Magwegwe MP Felix Magalela Sibanda (MDC-T) on Tuesday told Parliament that government should take urgent action to ensure banks and shops accepted soiled United States dollar notes to avoid exacerbating the suffering of old people and poor Zimbabweans.

Debating Finance minister Tendai Biti’s Mid-Term Budget Review, Sibanda said some shops were refusing to accept soiled notes, thereby causing unnecessary inconvenience to residents.

“Some shops are not taking soiled notes and it means after six months there will be no money and old people in the rural areas who have been keeping these notes are going to fail to use that money,” said Sibanda.

“I once went to the bank to try and change that money but they said they do not take orders from newspaper stories, but needed a directive from the minister to say they should take those soiled notes.”

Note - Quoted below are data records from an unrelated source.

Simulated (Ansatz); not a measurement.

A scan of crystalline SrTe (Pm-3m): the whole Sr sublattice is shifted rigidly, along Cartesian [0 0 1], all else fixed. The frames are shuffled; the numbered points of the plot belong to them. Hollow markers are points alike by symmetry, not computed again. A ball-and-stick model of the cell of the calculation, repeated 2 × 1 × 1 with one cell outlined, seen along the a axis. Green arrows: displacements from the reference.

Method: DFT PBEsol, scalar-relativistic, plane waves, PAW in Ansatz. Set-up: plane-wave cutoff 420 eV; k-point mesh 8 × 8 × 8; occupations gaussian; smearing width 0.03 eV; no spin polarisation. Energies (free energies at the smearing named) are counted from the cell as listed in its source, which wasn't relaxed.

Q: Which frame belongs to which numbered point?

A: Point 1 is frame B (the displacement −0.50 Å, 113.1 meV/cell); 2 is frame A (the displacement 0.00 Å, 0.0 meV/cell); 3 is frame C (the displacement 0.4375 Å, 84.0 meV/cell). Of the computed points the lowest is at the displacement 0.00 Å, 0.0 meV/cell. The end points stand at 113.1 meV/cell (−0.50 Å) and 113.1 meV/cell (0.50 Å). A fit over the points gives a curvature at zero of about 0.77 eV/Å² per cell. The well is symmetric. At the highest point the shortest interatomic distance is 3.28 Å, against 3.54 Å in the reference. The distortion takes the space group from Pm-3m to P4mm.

Sibanda said bread was being overpriced in Zimbabwe and there was need to create competition whereby bread was sold for a dollar for three loaves to end the overpricing.

On civil servants’ salaries, Sibanda said: “What will happen is that in the event civil servants go without money, there will be chaos. Do we have a parallel Minister of Finance because the way the civil servants’ salaries were released was like there is a parallel Ministry of Finance?”

Debating the same motion, Uzumba MP Simbaneuta Mudarikwa (Zanu PF) said: “The issue of demonitisation created poverty across the board, but it is a criminal offence to just wake up and say you have no money in the bank. We have an obligation to pay back that money, and we have to start with the rural areas and pay back, as well as the old people.”

He said people purchased buildings and houses during the era when they were “burning” Zimbabwean dollars, but now those people who suddenly became landlords were overcharging tenants in United States dollars.